In 1842, the Chinese government capitulated to Western military power and signed the Treaty of Nanjing. The treaty handed over Chinese sovereignty to Great Britain, prying open China to the vicissitudes of the global market and ending the country’s ban on the import, production, and consumption of opium. The empire had struggled for decades to control the substance, trying everything from appeals to Confucian values to a Reaganesque “War on Drugs.” Some even called for a death penalty. With China’s markets again open and its public health measures overturned, opiate use soared. By 1900, 10 percent of the Chinese population used opium and 3 percent were addicted. (For comparison, the United Nations Office of Drugs and Crime estimates that the prevalence for all drugs worldwide currently is about 5 percent.)

Today the global tobacco epidemic is exhibiting a similar trend. According to the World Health Institute, “nearly 80 percent of the world’s one billion smokers live in low- and middle-income countries.” Multinational corporations are seeking their own Treaty of Nanjing: they are using free trade agreements to usurp national sovereignty and stymy economic development. Tobacco kills six million people each year, and if current trends continue, it will kill one billion people in the twenty-first century.

Enter the Trans-Pacific Partnership (TPP). This free trade agreement between the United States, Canada, and ten Asian-Pacific countries is currently in negotiation, but has been dragged out far past its deadline (and slowed by the President’s lack of “fast track” authority). The TPP covers 40 percent of U.S. exports and imports and may well be the most under-reported story this year. The agreement, which would allow corporations to sue governments directly in an investor-state dispute settlement (ISDS), will put developing countries in the hands of multinational corporations. The potential for abuse is obvious from cases like Chevron vs. Ecuador, in which Chevron is trying to evade a domestic court ruling that it owes $18 billion for mass contamination of the Amazon. A three-person tribunal of lawyers can now choose to override the decision of the Ecuadorian court.

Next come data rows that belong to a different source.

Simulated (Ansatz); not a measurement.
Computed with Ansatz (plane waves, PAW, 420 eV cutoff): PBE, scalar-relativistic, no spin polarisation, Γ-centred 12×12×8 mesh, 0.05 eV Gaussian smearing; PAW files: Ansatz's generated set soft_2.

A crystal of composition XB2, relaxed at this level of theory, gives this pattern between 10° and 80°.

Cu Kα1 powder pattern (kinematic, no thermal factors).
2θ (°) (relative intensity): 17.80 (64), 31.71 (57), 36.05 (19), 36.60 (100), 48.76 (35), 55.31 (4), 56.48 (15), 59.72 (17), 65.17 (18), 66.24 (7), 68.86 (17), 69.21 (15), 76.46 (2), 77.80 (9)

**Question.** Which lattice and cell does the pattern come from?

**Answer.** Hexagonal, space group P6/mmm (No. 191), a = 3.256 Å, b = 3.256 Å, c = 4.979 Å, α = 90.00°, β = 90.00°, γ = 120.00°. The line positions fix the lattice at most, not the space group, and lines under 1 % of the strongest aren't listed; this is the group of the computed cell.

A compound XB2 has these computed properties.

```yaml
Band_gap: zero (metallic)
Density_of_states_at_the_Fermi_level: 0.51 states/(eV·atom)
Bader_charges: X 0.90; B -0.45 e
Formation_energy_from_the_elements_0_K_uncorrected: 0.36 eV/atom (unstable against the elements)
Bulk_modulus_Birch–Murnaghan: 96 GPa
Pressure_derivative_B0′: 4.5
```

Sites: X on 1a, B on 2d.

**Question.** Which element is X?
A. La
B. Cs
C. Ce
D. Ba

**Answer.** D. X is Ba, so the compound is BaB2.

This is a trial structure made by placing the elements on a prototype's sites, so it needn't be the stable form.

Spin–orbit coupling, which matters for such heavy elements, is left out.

The ISDS will also be insidious in cases like tobacco: opening countries to foreign markets for development can end up compromising public health.

Tobacco use in 3 billion individuals from 16 countries: an analysis of nationally representative cross-sectional household surveys. Gary A. Giovino, et al. The Lancet, August 2012.

Gunboat Diplomacy

In the face of international trade regulations, tobacco companies have used a tactic reminiscent of nineteenth-century British corporations in China: get the government to do the dirty work. In 1990, the GAO found that “the U.S. government provided assistance in removing [foreign-imposed trade] barriers.” The strategy was simple. The companies threatened to use Section 301 of the Trade Act of 1974, known as Super 301, to put countervailing tariffs on countries that did not open their markets to the multinational tobacco corporations. Within a year, the rate of tobacco use increased by 10 percent in affected countries. Following public outrage, a Doggett amendment has been inserted into every budget bill since 1997. Clinton signed an executive order in 2001 to prevent executive branch resources from being used to foster tobacco exports.

Now tobacco companies are working to weaken national regulations. In 2004, 168 states signed onto the Framework Convention on Tobacco Control (FCTC).The treaty is binding, but has no enforcement mechanism. It includes air-quality regulation, ingredient regulation, a ban on marketing, and excise taxes. Although the United States has signed the treaty, it has not ratified it.

Because the treaty sets minimum standards, Chris Bostic, Deputy Director for Policy at Action of Smoking and Health (ASH), told me that the industry has “gone after any country that has pushed the norm.” They use trade supranational trade courts—which are notoriously loath to put environmental, health, or labor standards over a buck—to strike down regulations on tobacco.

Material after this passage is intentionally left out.